More Nuthatch

Aunt Marg

Granny Pantie Power!
Just love the pictures, Cee Gee!

I'm a bird-lover through and through. From spring until fall, we enjoy the likes of Dark-Eyed Juncos, who have been chasing one another and vying for the title of our property for the past month now (they're just like kids), House Sparrows, House Finches, Mountain and Black-Capped Chickadees, and Red-Breasted Nuthatches.

We usually get a run of Pine Siskins (and I do mean a run, like anywhere between dozens to 100 - 200 birds) around September, and they usually stay until October, with a few staying even later, and of course so many others, some that I haven't identified as of yet, but I can watch them for house, and often do.
 

fmdog44

Well-known Member
Location
Houston, Texas
Every year we get a visit from Super Woodpecker. It does its thing on the outside wood trim. The first time I heard it I thought it was an air hammer.
 

Aunt Marg

Granny Pantie Power!
We have a slew of chickadees and nuthaches
Both very personable
They'll rest on my shoulder....eat outa my hand

Love 'em both

Great pics, CeeGee
That is the sweetest thing!

I have yet to get a chickadee or nuthatch to feed out of my hand or rest on my shoulder, but it warms me when I'm outside gardening and they show no concern over me, knowing I'm friend, not foe.

By far the chickadees are my very favourite.
 

Aunt Marg

Granny Pantie Power!
Mine too
Their beaks and faces are shorter...cuter

View attachment 103597
Yes, and there's just something so sweet about them. I love how passive and tender they are, always minding their own business, and nothing pulls at my heartstrings more than watching them bath under the sprinkler!

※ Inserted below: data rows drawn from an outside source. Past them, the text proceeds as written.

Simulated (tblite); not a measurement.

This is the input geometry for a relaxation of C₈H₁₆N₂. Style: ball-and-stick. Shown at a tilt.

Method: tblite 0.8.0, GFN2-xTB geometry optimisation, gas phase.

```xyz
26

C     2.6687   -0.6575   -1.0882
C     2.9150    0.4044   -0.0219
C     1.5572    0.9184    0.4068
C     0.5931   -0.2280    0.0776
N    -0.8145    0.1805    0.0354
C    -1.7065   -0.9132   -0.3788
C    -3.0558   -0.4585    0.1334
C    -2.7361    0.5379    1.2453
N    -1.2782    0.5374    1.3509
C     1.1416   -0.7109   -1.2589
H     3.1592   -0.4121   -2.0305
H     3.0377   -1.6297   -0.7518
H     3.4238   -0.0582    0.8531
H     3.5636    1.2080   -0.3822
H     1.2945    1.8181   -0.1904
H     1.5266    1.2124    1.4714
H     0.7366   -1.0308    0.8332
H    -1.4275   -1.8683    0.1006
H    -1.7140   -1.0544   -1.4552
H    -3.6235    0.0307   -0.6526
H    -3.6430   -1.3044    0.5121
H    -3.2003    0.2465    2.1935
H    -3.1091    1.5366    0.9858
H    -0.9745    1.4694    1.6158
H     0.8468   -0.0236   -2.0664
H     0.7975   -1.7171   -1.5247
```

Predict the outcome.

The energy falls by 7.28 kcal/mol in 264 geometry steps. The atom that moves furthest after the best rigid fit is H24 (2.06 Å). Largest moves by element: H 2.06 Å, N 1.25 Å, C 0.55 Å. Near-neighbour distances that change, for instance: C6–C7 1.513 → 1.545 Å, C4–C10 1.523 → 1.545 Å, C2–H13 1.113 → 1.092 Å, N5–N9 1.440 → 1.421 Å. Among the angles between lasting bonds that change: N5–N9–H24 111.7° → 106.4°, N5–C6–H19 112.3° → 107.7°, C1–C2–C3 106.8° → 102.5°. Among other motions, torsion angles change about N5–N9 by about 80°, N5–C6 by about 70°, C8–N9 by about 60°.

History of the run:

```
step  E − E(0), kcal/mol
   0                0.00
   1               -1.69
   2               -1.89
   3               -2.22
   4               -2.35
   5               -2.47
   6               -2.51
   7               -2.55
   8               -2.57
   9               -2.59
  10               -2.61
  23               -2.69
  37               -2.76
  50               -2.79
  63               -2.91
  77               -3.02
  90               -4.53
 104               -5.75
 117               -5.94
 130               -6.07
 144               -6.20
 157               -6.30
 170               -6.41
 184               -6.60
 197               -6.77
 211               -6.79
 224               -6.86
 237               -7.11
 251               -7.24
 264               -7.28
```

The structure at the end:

Wiggling their tail feathers back and forth, fluttering happily, they really know how to make my day.
 

Aunt Marg

Granny Pantie Power!
Gary.

It was a few years ago, but one early morning I went out to turn the water on, and sitting under the cedar trees with a tiny little ball of fluff. At first I almost missed it, but upon closer inspection, it was a tiny little baby chickadee.

Worried sick that he was lost or that mom had cast him away, dear husband and I were on the telephone to the veterinarian, and within seconds the vet calmed our concerns and told us not to worry. In the meantime, dear husband got the ladder, coaxed the tiny little fluff-ball into the palm of his hand, and climbing up to the top of the ladder, dear husband set the little baby down inside one of the tops of the cedar trees.

We babysat that little chickadee as if it were our own, and a few hours later mom returned with 2 other baby chickadees, fluff-balls, too, but able to fly and stay with mom. What unfolded next was heaven on earth, for the mom and other two little ones, spent the next hour jumping from branch to branch, with mom talking up a storm the whole time, as if she along with the baby siblings were trying to teach the helpless baby how to fly, or how to take that first step to freedom, and just like that, the little one made a few jumps with the others, and away the family went.

I'll never forget it.
 

Gary O'

Well-known Member
Location
Oregon
Our first year at the cabin taught us a lot

Like big windows fool most wild birds into cruising thru the cabin

This one took out a few avian friends before my lady draped a crocheted something in it

CABIN FRONT.jpg

We'd hear a 'bonk' and sure enough, another one bit the dust

Except the last time

We had a flock of nutcrackers swoop in and stay for a few days
They were mostly bullies
Crowded out my little guys
Hogged the feeders

One took if upon hisself to fly thru that octagon window
Plopped on the ground
Thought it was another goner
Got the shovel
Turns out, it was just stunned
Set him on the picnic table and kinda petted/stroked him for a few minutes
He tried to walk, fell, tried again
I put him on a stump, by hisself
Watched







Within 20-30 minutes, he gathered himself and flew away
A bit cockeyed flight, but he was flying
Had a limp
Came back for several days

Then, they just all flew away

Now we have the crocheted 'drape'
Still gives light, but not so deadly or tempting
vfji3DU.jpg

octogon window.jpg
 

Aunt Marg

Granny Pantie Power!
Our first year at the cabin taught us a lot

Like big windows fool most wild birds into cruising thru the cabin

This one took out a few avian friends before my lady draped a crocheted something in it

View attachment 103606

We'd hear a 'bonk' and sure enough, another one bit the dust

Except the last time

We had a flock of nutcrackers swoop in and stay for a few days
They were mostly bullies
Crowded out my little guys
Hogged the feeders

One took if upon hisself to fly thru that octagon window
Plopped on the ground
Thought it was another goner
Got the shovel
Turns out, it was just stunned
Set him on the picnic table and kinda petted/stroked him for a few minutes
He tried to walk, fell, tried again
I put him on a stump, by hisself
Watched







Within 20-30 minutes, he gathered himself and flew away
A bit cockeyed flight, but he was flying
Had a limp
Came back for several days

Then, they just all flew away

Now we have the crocheted 'drape'
Still gives light, but not so deadly or tempting
View attachment 103608

View attachment 103607
Do hope the Nutcracker recovered fully.

We've had a few American Robins fly into windows, so over the course of summer we lower the window coverings first thing in the morning, and that's been a game-changer. Haven't had a window incident since.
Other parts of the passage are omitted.